Yes, we're a little prolific with the food posts lately. Chalk it up to the time of year when the availability of fresh produce makes cooking and baking so enjoyable.
We picked up some plums on sale this week. I wait all year for fresh summer fruit and it disappears around here pretty quickly. So I had to make this pie right away because I'm sure that in a few days all the plums would be gone.
Family legend has it that my grandmother made the most wonderful plum pie. But by the time she baked it for me, her eyesight was poor and she'd fallen out of the habit of baking. Add to that the fact that she made her pie crust with olive oil and I begin to wonder if her plum pies weren't better in retrospect than actuality (a bit like camping trips).
The sad thing about fruit is that it's become increasingly hard to find any that taste good. Strike that. It's become increasingly hard to find any that tastes -- period. Organic produce around here is way beyond my means and I've not yet found a local source for plums. Peaches and apples, no problem. Plums, forget it.
Anyway, this was one of those tasteless grocery store buys that every once in awhile produces a good plum. Unfortunately, I wasn't so lucky with this batch, but I had hopes that the baking might bring out some flavor.

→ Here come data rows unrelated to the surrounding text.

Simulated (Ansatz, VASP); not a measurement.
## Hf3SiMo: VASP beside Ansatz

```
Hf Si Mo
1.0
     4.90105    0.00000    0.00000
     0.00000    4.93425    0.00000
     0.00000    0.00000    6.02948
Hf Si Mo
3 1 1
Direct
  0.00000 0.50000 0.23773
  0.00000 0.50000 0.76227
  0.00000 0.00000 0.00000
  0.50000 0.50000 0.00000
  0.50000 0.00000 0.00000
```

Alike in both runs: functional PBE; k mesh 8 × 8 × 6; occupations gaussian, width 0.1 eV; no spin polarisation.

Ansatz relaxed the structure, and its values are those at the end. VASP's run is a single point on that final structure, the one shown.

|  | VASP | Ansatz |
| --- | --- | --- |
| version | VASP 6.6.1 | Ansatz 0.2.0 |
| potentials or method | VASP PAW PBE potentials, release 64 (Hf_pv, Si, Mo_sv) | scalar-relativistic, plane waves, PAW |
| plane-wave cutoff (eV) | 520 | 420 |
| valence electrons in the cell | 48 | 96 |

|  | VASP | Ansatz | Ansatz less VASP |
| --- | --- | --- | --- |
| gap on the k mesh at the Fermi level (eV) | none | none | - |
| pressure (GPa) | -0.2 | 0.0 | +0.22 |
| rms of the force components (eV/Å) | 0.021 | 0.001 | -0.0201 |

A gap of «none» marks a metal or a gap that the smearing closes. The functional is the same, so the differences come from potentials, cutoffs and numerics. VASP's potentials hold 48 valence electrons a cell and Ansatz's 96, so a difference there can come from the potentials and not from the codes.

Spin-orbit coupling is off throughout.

Well, anyway, that was the plan.
Appearance-wise, they were lovely (which seems to be the primary goal of grocery story produce -- all appearance and no substance. I'll leave you to make the obvious metaphorical connnections...)
Now, let's talk pie crusts.
There is a school of thought that says either you are a person who can make a wonderful pie crust or you are a person who cannot. Whenever someone tells me they can't make a pie crust -- excluding the people who say that because they don't want to make a pie but feel under some moral obligation that they should -- I tell them they're trying too hard.
There is a reason they call it "easy as pie." Crust too tough? You fiddled with it too much. Once the water is in, bring the dough together and let it alone in the fridge for awhile. So what if you can't get the rolled-out crust into the pie plate in one piece. Piece it together and seal it with your wet finger. No one is taking pictures for Bon Apetite. Pie is pie.
Besides, once you slap that sucker on a plate, no one is going to care that their slice isn't a perfect equilateral triangle; double so if you serve it with ice cream.
Of course, you can buy a passable ready-made pie crust, but here's my thought about that (yes, I have an opinion about pie crust): Making a pie crust is a little bit of a workout; all that cutting in and rolling out stretches some muscles and burns a few calories, making pie consumption a little more justifiable -- not the whole pie, mind you -- a nice, conservative piece. Anyway, that's what I tell myself.
So, for the record, for an 8-inch pie:
2 cups all-purpose flour
1 tsp. salt
3/4 c. vegetable shortening (or cold butter, if you are so inclined)
approx. 5 T. ice cold water
You know the drill: Mix the flour and salt. Cut in the shortening until the size of baby peas. Add water in tablespoon increments and stir with a fork just until dough comes together. Divide in half, wrap and refrigerate for 20 min. or so.
Roll out one half of the dough and place in pie plate. Dump in plum mixture and dot with 2 T. butter.
Roll out second half, top pie and crimp edges. If the fruit is particularly tart, I'll brush the top with milk and sprinkle on some sugar. Using a fork, stab the crust all over making steam vents (By family rule, I am required to form my stabs in the shape of the letter that the filling begins with, as if I'm churning out a large variety of pies on this particular day and won't be able to remember what this one is. I continue to do this because...well, I just do.)
Bake at 450 degrees F. for 10 minutes, drop the temperature to 350 degrees F. and bake for 40 to 45 min. more. Cool on a rack.
(This crust comes from the label of the Crisco shortening, which my mother copied down in her recipe file and we've always used. It's probably still on the label -- I never bothered to check)
Unfortunately, the crust was the best thing about this particular pie. Other than that, it could have been a styrofoam pie for all the flavor you could taste. But, I whipped up some cream and slapped it on top and everyone was satisfied but me.